Historically, accessibility features existed as add-ons for consumers to seek on their own and too often did not present themselves as practical options for integration into the app everyone downloads. Requiring people with disabilities to lean on others to integrate these features for them as aftermarket tools is a costly method of providing accessibility and is not ideal for app companies that want their offerings to be accessible out of the box.

This is where software marketplaces have improved the landscape for developers and consumers with disabilities. Platform-level features currently allow consumers to activate key accessibility features, such as verbal commands, ubiquitously across their device experience. Platforms facilitate this by providing developers with open access to a wide range of application programming interfaces (APIs).
During my M-Enabling Summit panel, we discussed this evolution and how existing government interventions that are underway—namely, the European Union’s Digital Markets Act—make it more difficult for platforms to offer these accessibility tools feasibly, effectively, and affordably for developers and consumers. And we know that such a result is not hypothetical – see, for example, the decision made by larger companies not to roll out new AI features (which have immense benefit to those with a wide range of disabilities) in the European Union due to compliance burdens associated with the AI Act.

So, while digital platform interventions by governments have not focused on support for and access to accessibility features, they should. Reducing or eliminating their availability and ubiquity would turn back the clock for smart device owners with disabilities and force them to once again rely primarily on aftermarket options, a huge step backwards.

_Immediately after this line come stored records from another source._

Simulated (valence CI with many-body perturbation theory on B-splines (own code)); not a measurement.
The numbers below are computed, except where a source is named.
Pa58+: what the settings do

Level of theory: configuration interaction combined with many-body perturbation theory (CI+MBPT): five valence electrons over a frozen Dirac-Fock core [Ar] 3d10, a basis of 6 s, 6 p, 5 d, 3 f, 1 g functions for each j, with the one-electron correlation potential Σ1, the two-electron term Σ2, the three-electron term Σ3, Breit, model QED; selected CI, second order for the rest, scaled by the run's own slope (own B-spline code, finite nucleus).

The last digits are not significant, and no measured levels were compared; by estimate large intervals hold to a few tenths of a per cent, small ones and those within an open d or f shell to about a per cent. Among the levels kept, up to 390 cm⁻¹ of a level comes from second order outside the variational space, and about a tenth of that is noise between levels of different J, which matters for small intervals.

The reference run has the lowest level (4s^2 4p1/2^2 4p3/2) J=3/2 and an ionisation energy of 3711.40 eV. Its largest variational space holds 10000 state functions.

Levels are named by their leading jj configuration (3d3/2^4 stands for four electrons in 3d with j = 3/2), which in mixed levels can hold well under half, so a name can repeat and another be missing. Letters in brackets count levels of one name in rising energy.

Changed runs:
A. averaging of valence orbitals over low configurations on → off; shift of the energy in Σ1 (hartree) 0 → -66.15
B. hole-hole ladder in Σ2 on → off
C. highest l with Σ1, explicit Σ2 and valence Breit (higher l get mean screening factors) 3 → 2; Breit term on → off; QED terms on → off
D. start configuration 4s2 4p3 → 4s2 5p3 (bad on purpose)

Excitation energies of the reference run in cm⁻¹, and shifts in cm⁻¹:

Reflecting on the discussion at the M-Enabling Summit, I think it is vital that the pro-consumer attributes of the platforms that small technology developers and consumers with disabilities rely on be brought to the fore. It is more important than ever that we avoid disrupting access to the most basic consumer protection features consumers and developers rely on in the app economy, with accessibility being given the same priority as privacy, security, and the protection of intellectual property.